I have a desktop computer that's a few years old, I ressurected it just there a few days ago. The NIC in it is the "3Com EtherLink III ISAPNP", also known as the 3Com 3c509b, which is about a decade old at this stage.
The card is capable of both 10 Mbps and 100 Mbps. The card was designed in the period when 100 Mbps was being phased in and so while it *can* work at 100 Mbps, it defaults to 10 Mbps when it checks the line (irrespective of whether other hosts on the collision domain are working at 100 Mbps).
I have a boot disk for the card which lets me set its settings (e.g. I can set it to work in Full Duplex), but it doesn't let me choose whether to use 10 Mbps or 100 Mbps.
Does anyone know of a way of forcing a NIC to 100 Mbps? Or does anyone have experience with this particular card and know a way of getting it to work at 100 Mbps? I'm working with Windows XP Pro SP2.
Is it? The 3c515 is, but the 3c509 and 3c509B are not. The 3c905 of course is, but that is a PCI card. Mind that you will have a hard time getting any serious throughput on an ISA bus, so there is not much point in trying to force the issue.
Wups I must have gotten it wrong... I was almost certain I saw "10/100" written somewhere.
I was looking at NIC's on eBay just there and it seems you can get a 100 Mbps card for less than $5 :-O
I also see that there's these little USB connectors that are basically a really really small NIC:
Are these any use? I have USB 2.0 slots in my PC but they're on a card that connects via PCI... so I'd probably be better off cutting out the middle-man and getting a NIC that connects directly to PCI? Then again it would be hand having a tiny little NIC I can carry around and stick into computers via USB :-D
What brand should I look for on eBay when buying a PCI NIC? There's a few Realtek cards for less than $5. I've a gigabit Realtek NIC in my laptop and I've had no trouble with it. (But then again I've never gotten a chance to use it at 1 gig ha). Should I go with Realtek? Or is there a PCI 100 Mbps NIC out there that's head and shoulders above the rest? (and which I can still get for about $5 on eBay :-D).

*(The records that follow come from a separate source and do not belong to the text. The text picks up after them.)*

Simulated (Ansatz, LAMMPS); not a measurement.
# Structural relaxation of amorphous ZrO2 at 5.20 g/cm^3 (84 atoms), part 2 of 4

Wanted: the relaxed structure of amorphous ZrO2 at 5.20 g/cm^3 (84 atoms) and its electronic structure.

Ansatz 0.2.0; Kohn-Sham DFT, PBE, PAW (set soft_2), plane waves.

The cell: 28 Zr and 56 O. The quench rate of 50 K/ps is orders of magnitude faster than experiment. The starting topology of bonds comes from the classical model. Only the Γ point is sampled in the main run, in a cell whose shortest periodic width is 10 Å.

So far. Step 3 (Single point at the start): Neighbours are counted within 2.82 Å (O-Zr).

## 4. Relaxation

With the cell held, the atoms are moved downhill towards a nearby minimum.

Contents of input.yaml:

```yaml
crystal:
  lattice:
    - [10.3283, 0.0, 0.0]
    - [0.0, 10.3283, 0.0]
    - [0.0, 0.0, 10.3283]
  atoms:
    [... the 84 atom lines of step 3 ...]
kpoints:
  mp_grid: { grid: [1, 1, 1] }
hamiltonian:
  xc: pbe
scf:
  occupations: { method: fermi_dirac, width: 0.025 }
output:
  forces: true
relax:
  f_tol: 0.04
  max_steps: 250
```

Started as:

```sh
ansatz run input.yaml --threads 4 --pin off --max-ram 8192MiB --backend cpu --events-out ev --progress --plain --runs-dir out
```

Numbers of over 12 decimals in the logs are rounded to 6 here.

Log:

The main throughput I'll need will be for Samba file-sharing, basically copying a few gigabytes to the desktop machine when I'm backing stuff up. Do you think a 100 Mbps PCI would be a vast improvement over the 10 Mbps ISA, or are there other bottlenecks which decrease the difference? The machine with the Samba share is a Pentium III 500 MHz with a pretty fast hard disk.
And last but not least, would it be pointless to connect a gigabit NIC into a PCI slot?
Thanks for your help jpd, and thanks for those links too.
You can get them new for that, or almost that. Those tend to be realtek cards, and you do get what you pay for. They're fine if all you want to do is drive a 2Mbit adsl modem, or have otherwise low to moderate needs and CPU to spare. I still wouldn't want them in my systems.
I have little experience with how well USB NICs perform. They are indeed useful if you have an USB slot and quickly need to link up something. If you can put in a PCI card, that'd be my first choice, if for no other reason than that it's one less dangly thing sticking out that might get knocked off or get lost or whatever.
Looking at that link, I notice ``Full-speed (12Mbps) usb device''. I don't know whether the USB 2.0 mentioned elsewhere in there means it'll go even faster on the USB side if USB 2.0 is available, but if it doesn't, it won't be able to keep up with a fast ethernet PCI NIC.
My preference goes out to digital-now-intel 21143 (`tulip') cards, and the intel pro 10/100 (8255x and 8256x) cards, 3com 905c after that, then the rest, and way way way after that, anything realtek or its clones(!). For a server 3com 980 is also an option because its hardware does checksum offloading, but you won't notice gains from that in casual use, just like most people don't notice the low realtek performance.
That's all about 10/100 cards. If you can find a GigE card cheap and it isn't realtek I'd probably go for it (eg intel, broadcom, syskonnect). I have to say I'm not up to speed on relative GigE NIC performance so maybe someone else can chip in with experience there.
Another way to increase performance is to reduce the traffic needs. Specialised backup software can reduce the amount of data that needs to be transferred. Or moving the tapedrive or getting an extra dvd burner might be options as well. It's all in how you organize things.
I can't tell from here where there are additional bottlenecks, if any. If that machine is the slower of the two, check that it too has a reasonably fast NIC, and not a realtek. If it has an ISA 10Mbit card, you won't see gains. If the disk is fast in theory but the disk controller is not, you won't see gains either. And so on and so forth.
For example, someone complained his two fast machines with a good quality NIC each didn't get the full performance out of the shared internet link. Turned out the router/firewall/gateway was an old leftover box with two realtek cards in it. In that case, moving the realteks to the newer machines and putting the better cards in the gateway saw satisfactory improvements for little effort and no cost.
And then there's the network infrastructure to condsider. If you have an old 10Mbit hub to tie it all together, no amount of GigE NICs is going to help you, unless and until you also get a GigE switch.
That depends a bit on your traffic patterns. For example, GigE NICs driving a 100Mbit link can outperform fast ethernet NICs if the traffic consists of mostly small packets.
You probably will see some gains, especially if both the disk controller and NIC are on 64bit and/or 66MHz PCI. Whether it will likely be worth it someone else can say better than I can, altough that someone would probably need more detailed information as well. Whether it'll be worth it to you is something else again.
 The design is by digital, but intel acquired the plans and sold them under its brand for a while too.